This year’s lower growth of Latin America economies is expected to cause an increase in unemployment rates, according to a report released this week.
"In this new, less optimistic scenario, the urban unemployment rate in 2018 is not expected to be consistently higher than 2017, once again hovering around 9.3 percent," reported the Economic Commission for Latin America and the Caribbean (ECLAC in English, CEPAL in Spanish) and the International Labor Organisation (ILO).
After the region reached its highest rate of unemployment in the last 12 years in 2017 (9.3 percent), for the first time in four year the rate has been predicted to decrease to nine percent by 2018.
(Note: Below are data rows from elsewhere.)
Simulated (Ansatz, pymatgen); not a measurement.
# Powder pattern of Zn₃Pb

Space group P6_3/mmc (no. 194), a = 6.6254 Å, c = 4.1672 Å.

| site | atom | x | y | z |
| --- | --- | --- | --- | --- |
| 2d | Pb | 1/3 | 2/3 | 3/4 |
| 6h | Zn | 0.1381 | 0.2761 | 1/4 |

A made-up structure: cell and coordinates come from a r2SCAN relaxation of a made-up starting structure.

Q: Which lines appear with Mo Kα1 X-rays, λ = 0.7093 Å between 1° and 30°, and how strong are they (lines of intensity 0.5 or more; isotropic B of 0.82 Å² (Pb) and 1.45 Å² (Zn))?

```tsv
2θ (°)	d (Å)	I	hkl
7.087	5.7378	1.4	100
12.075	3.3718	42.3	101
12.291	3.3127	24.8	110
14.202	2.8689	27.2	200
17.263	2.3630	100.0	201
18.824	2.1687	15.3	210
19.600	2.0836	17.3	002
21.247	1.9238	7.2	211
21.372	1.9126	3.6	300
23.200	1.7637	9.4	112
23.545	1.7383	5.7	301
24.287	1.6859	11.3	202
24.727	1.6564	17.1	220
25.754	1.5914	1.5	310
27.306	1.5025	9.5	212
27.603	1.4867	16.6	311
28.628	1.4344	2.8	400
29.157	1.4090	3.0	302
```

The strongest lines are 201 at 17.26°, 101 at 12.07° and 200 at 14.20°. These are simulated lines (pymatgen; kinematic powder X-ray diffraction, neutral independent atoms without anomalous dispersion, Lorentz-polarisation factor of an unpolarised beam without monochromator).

However, the expansion of regional economies has been less dynamic than expected. The growth estimate for 2018 was reduced from 2.2 percent at the end of 2017 to 1.3 percent in October 2018.
Although the first semester of 2018 registered an unemployment rate reduction of 0.1 percent after seven semesters of interannual increases, the second half of the year will not be affected by any declining trend, according to the report.
In the first half of the year, Brazil reached a 14.7 percent unemployment rate, followed by Argentina with 9.4 percent, Uruguay (8.7 percent), Colombia (10.7 percent), Paraguay (7.4 percent), Peru (7.1 percent), Ecuador (5 percent), and Mexico (3.5 percent).
ECLAC and the ILO also predicted "the transition toward sustainable energy will generate more than one million jobs in Latin America and the Caribbean by 2030."
In the same manner, the transition to a circular economy, “in which the efficiency and usefulness of materials is improved by promoting durability, the ability to repair, remanufacture, reuse and recycle," would generate 4.8 million jobs in 2030.
"The creation of jobs in the sectors of steel, aluminium, wood and other metals will more than compensate for the losses associated with the extraction of minerals and other materials," the report explained.